The first set of experiments focused on looking at parallelization at the forest level. This means that we were parallelizing over the creation of independent decision trees in the forest. The setup for this experiment was training 10 decision trees with a maximum depth of 5. The first method of parallelization that we looked at was using \texttt{#pragma omp parallel for}. In this experiment, we compared total training time in seconds for the sequential implementation against several different scheduling strategies. Each configuration was run 5 times and the average training times are shown below.

Schedules vs Training Time

Average Training Time for Different OMP Task Schedules

We can see from this graph that there was a significant decrease in total training time when we parallelized over the trees with a simple #pragma omp parallel for. As we have discussed before, this is because the individual decision trees in a random forest are completely independent and therefore easily parallelizable during training. The different schedules did provide some more speedup with the guided schedule producing the best results, with an average of 0.403 seconds over the 5 trials. In general, we may see that the static schedule did slightly worse than the dynamic and guided schedules because the computational complexity of training each decision tree may be highly variable depending on the splits that are chosen. As a result, having a static assignment of threads to work may not be the most optimal way to assign work to the threads. With the dynamic schedule, threads will be assigned to the next tree that is ready to be trained which allows for more flexibility despite the larger cost for scheduling work. The guided schedule, which is somewhat similar to the dynamic schedule except that the size of the chunk is proportional to the number of unassigned iterations and therefore as computation continues, the size of the chunk will decrease. This scheduling type works best when iterations are poorly balanced with respect to the amount of computational cost because the larger chunks reduce overhead of scheduling at the start and the smaller chunks fill the schedule towards the end of the computation and improve load balancing. Therefore in random forest, where iterations are quite variable, this scheduling method would be expected to perform slightly better, as we saw in this experiment.

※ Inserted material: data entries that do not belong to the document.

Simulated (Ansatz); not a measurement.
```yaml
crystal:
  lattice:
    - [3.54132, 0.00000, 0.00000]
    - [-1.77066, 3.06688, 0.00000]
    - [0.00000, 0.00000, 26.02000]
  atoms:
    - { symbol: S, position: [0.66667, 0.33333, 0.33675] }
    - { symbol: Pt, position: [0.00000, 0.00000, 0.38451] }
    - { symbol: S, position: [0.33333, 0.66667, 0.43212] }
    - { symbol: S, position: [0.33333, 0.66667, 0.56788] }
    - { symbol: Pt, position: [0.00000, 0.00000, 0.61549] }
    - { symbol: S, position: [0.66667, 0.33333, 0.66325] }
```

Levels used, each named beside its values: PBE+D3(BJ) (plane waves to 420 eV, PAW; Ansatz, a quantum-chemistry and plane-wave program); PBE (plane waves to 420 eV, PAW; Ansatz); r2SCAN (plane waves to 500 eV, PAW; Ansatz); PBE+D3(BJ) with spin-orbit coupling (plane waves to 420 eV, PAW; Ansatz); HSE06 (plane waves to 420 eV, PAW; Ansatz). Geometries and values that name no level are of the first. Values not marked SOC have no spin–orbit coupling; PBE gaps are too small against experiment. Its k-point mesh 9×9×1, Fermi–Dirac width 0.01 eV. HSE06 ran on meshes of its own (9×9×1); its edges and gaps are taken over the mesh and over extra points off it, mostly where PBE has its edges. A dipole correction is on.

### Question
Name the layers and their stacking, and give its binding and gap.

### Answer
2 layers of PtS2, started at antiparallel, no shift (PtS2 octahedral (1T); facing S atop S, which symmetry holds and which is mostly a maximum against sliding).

Experiment 2: Impact of Number of Splits per Feature on Training Time

In the following few experiments, we looked at the impact of the constant NUM_SPLITS_PER_FEATURE on other values. The experimental setup was the same: 10 decision trees with a max depth of 5. This experiment was run given the results from the previous. Therefore, we are currently implementing forest-level parallelism for all trial runs using a guided schedule. In this experiment, we looked at the impact of the number of splits per feature on the accuracy and average training time of the random forest algorithm. The results are in the two plots below.

Accuracy vs Num Splits

Train Time vs Num Splits

Accuracy and Training Time vs NUM_SPLITS_PER_FEATURE

As can be seen from the plots, the average training time significantly increases as the number of splits per feature is increased. This is expected because as we increase the number of splits that are being computed per feature, this significantly increases the computational cost of training a single decision tree as we have to consider may more splits. However, we notice that the accuracy of the model does not significantly increase as we consider many more splits. This means that these large numbers of splits are not learning much more information about the dataset and therefore may not be needed. As a result, we can pick the smallest number of splits that gives us an accuracy that is acceptable. We see that from 3 splits to 10 splits, the accuracy only increases from 0.803 to 0.805. However, the average training time increases from 0.142 seconds to 0.49 seconds. Therefore, we determined that this small increase in accuracy is not worth nearly 3.5 times the training time and therefore we chose 3 to be the optimal number of splits per feature that maximizes accuracy while keeping a reasonable training time.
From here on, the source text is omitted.